By Marcus Leach
The latest Office for National Statistics (ONS) unemployment figures show a fall in the number of people out of work to reach 2.45 million.
However, the number of people claiming unemployment benefits rose to 1.52 million — the biggest jump in two years. The number of young people (aged 16-24) who were unemployed in the three months to May 2011 fell to 917,000.
Last month’s ONS unemployment figures revealed unemployment amongst 16-24 year-olds fell slightly after hovering dangerously close to the 1 million mark. Despite this, with the number of graduates flooding on the market, finding employment still remains tough for young people.
“The jobs market remains extremely competitive. It’s important that young people are placed into work early on," Carmen Watson, the Managing Director of Pertemps Recruitment Partnership, said.

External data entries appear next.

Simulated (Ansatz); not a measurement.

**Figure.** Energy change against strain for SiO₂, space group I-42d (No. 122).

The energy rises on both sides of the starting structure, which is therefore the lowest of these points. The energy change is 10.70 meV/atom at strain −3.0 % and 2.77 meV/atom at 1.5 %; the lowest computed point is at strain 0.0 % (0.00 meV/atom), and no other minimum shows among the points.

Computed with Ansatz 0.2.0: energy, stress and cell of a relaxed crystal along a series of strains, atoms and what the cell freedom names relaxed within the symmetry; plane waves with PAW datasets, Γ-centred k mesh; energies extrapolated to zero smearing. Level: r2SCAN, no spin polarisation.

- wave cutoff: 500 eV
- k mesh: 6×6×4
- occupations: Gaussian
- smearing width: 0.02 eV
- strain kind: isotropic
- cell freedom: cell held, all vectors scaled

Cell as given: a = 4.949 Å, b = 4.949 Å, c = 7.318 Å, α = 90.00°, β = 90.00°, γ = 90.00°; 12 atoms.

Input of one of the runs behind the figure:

"My advice to young people is to be flexible — some experience is better than no experience. Take up any practical or temporary experience you can get because it will give you first hand experience into ‘real world’ scenarios and as a result help you to develop a range of transferable employability skills that employers are looking for.”
Earlier this year, George Osborne highlighted his concerns over a growing ‘skills gap’ between job seekers and employers. The largely stagnant jobs market and stiff competition for the places available means that students will do anything to stand out to their perspective employers.
As a result, work experience placements and summer ‘boot camps’ are increasingly gaining popularity amongst students to help them stand out in the jobs market.
“The rising popularity of temporary placements marks a change in the mentalities of young people as typically students didn’t make the most of the valuable work experience opportunities during term or holiday times," Carmen continued.
“Work experience placements will not only enhance your CV but give you an insider’s view of an industry. They will also provide you with an opportunity to network and make contacts that could help you maximise your chances of landing a job.”
Overall, UK unemployment has started to fall after an unprecedented rise over the last year but the number of those claiming benefits remains a concern. Recent measures introduced by the government will look to create new opportunities to vulnerable sections of society such as young people and the over fifties.
“Despite the stagnant jobs market, companies still need to work hard to entice the best talent and put together attractive packages with incentives such as training,” Carmen concluded.